World Without End
ISBN: 9780330490702
Description
On the day after Halloween, in the year 1327, four children slip away from the cathedral city of Kingsbridge. They are a thief, a bully, a boy genius and a girl who wants to be a doctor. In the forest they see two men killed. As adults, their lives will be braided together by ambition, love, greed and revenge. They will see prosperity and famine, plague and war.
Reviewed on 7th September 2009
The sequel to Follet's earlier work, Pillars of the Earth, is another tale of the builders and monks in the city of Kingsbridge, set two hundred years after the original, in the mid 14th Century. Despite being a sequel there is absolutely no need to have read the original, as the plots are completely separate.

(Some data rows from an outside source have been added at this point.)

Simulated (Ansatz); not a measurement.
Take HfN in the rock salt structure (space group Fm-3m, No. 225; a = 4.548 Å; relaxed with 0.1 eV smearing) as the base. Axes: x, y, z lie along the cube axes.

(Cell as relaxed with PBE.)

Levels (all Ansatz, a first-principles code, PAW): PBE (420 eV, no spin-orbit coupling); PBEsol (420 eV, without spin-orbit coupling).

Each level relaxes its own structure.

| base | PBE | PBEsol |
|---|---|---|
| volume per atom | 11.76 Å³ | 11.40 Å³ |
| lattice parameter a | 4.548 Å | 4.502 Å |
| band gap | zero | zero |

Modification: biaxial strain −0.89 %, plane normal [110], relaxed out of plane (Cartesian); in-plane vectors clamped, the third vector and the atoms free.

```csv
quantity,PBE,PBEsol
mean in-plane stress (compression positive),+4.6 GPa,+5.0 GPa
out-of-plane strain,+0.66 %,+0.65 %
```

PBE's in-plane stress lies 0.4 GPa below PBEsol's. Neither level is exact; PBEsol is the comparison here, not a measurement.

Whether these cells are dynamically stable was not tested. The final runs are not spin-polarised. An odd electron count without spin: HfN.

If I was publishing this book, I would have titled it something more along the lines of 'The Randy 14th Century' - particularly for the first third, where there seems to feature more sex than speech. Freud would have a field day analysing this. Other than that it's a complicated mix of storylines that, while seemingly unconnected, cross in interesting and sometimes overly convoluted ways.
The good characters are highly loveable - and that makes the middle third less bearable, as one of them does not feature for some time and others go off on a pointless side story that seems to lead no-where. The bad characters on the other hand are utterly detestable, to the extent that some seem comically unbelievable. It is interesting that the monks in this novel seem to generally be the bad characters, whereas in the original novel they were at worst neutral.
Despite being set around a cathedral, the book has a distinctly anti-religious feel to it, with the religious characters being shown as selfish, greedy, power-hungry and hypocritical, while the characters who choose to challenge or disbelieve are generally the more likeable. I'm glad, as the other way round would have been tedious - though it possibly goes a little too far in making some of the monks seem incredibly annoying.
I wouldn't call this the best book ever, but it's certainly a nicely lengthed novel and it doesn't leave you wanting any more by the end - although another sequel set a couple of hundred years later again wouldn't go amiss.